Lord Regent: Deacon Wulf
Goblin Squad Member
|
| 1 person marked this as a favorite. |
I will be quick:
1) Settlements have only so much available space and it is impossible to expand this.
2) Settlements can expand their area of influence with POIs.
3) Settlements will be required to "support/train" the skills of the players.
With those facts quickly stated:
If a settlement supports all the classes it can in order to grow population wise, how in the hell is their enough room to fit things like an auction house or a bank?
Will an auction house support some class? Will a bank?
Does Golgotha just need to conquer a settlement in order to split the class training/support so that it can house other types of buildings without worry?
Looks at T
TEO Lone_Wolf
Goblin Squad Member
|
@Toombstone and @Deacon Wulf:
Near the end of Gobbocast #13, Lee does briefly mention the Settlement conquering.
Basically, during war any Settlements that are taken are not necessarily destroyed; "winning" Settlements can claim all those hexes as their own (they don't have to rebuild the captured settlement, per se), or they can destroy the Settlement.
Lord Regent: Deacon Wulf
Goblin Squad Member
|
I hope GW keeps to it's "You can't be self-sufficent policy", and that a CC can't hold two settlements (even a conquered one)"
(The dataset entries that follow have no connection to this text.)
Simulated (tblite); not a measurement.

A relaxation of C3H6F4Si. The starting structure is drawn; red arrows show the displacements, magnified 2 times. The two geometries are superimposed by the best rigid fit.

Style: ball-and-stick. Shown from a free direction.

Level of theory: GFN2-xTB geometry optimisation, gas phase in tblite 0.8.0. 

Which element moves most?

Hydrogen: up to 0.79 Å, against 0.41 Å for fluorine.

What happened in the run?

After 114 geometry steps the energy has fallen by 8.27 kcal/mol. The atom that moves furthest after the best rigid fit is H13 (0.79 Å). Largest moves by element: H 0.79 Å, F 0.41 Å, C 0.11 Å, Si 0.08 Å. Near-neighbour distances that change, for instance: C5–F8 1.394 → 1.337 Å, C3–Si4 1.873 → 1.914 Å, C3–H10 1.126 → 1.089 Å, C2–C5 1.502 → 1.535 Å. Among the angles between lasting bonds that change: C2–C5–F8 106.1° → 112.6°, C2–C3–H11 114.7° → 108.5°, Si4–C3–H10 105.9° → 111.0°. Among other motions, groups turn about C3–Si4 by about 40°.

Thats kind of funny considering one of the CCs of the settlement just needs to break from the first to take over the second. They would follow the same leadership, it would just expand their nation.
Edit: Came off kind of rude, but the effect remains the same.
Lord Regent: Deacon Wulf
Goblin Squad Member
|
When I say CC, I'm referring to any and all personnel from lowest grunt to the top dog, including any council/leadership member relations.
I think you are fooling yourself.
Golgotha consist of so many CCs identified here numerically: 1,2,3,4,etc...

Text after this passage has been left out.